To become a CCIE you need detailed knowledge of OSPF. Most candidates will have read the TCP/IP Volumes by Doyle and maybe even the RFC written by J Moy.
This book is also written by J Moy and it is basically the bible on OSPF. The great thing about this book is that is like a less dry version of the RFC and it explains the design decisions in OSPF.
Why did they choose to make it link state instead of distance vector? RIP had issues with large networks and the large updates being sent and your network diameter was limited due to the hop count limit. Why did they choose to run it over IP instead of making it a link layer protocol or run it over UDP or TCP? This is also explained in the book.
Creating a protocol takes a lot of work and making it interoperable is a challenge. Moy describes how they did interoperability tests where the first test was hosted at Proteon. It was a common occurence to see developers from several companies leaning over a competitor’s shoulder, trying to fix a bug!
I’m still reading the book but it has been great so far. I you get a Safari subscription you can read all the books you like. I recently did and I can really recommend it.
5 thoughts on “OSPF: Anatomy of a routing protocol”
hey Daniel~have you read INE’s volumeII TS workbook?What do you think about those ten labs?After i have read a few labs,i think they are somehow too simple for the real lab.
Any recommended material for the TS session ?
last,your blog really helps me a lot
So far no vendor has done a great job. The biggest reason is that the real TS topology is so much larger than any vendor is using. This will have effect psychologically. You can get a bit shocked by the size of it if it is the first time you go there. With that many devices you can of course test more things as well like more advanced BGP scenarios and such.
Also the TS labs I’ve done so far sometimes seem a bit overly complicated and not in the kind of way that would really prepare you for the lab.
The best I’ve seen so far is the Cisco360 mock labs which runs IOU and has a real size TS topology. It costs a bunch though.
INE is on their way of updating their TS labs and it looks much better. It will be running on a similar size topology as Cisco on real devices.This will be the thing to go for when it is released.
Good luck in your studies. Thanks for the compliments on the blog.
Oh man, I still have so many books to read and this is another interesting one!

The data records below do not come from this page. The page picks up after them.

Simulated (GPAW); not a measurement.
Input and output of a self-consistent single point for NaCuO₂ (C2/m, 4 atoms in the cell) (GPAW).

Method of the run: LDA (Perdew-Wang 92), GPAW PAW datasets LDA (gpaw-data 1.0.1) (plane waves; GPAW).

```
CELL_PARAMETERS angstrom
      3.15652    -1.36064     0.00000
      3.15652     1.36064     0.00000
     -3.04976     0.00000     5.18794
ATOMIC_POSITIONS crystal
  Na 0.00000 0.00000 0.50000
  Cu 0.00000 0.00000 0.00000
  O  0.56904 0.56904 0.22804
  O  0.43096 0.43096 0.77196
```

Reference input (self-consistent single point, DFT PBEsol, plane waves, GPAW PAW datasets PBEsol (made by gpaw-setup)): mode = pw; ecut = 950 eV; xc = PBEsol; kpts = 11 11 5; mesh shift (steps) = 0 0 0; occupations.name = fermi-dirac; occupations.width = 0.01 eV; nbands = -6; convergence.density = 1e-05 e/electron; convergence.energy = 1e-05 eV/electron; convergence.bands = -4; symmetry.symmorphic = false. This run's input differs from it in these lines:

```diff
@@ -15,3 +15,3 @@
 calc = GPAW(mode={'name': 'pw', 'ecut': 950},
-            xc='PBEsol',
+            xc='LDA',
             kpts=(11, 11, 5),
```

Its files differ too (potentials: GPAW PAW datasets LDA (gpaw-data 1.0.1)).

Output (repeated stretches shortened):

I actually just got a used copy of this off Amazon. Great book. I especially loved his description of the meltdown caused by the circular sequence numbers in the first link state protocol they ran on the Arpanet. Make you realize how badly things can go wrong with thee protocols…
NOT A RELATED QUESTION BUT STILL 😛
“R1–R2–R3(184.108.40.206/24)…when using MPLS, all the LSR’s will assign a local label for it (fine enough) but why does LDP share the upstream LSR assigned label with downstream LSR??? Is there any specific reason for doing it???”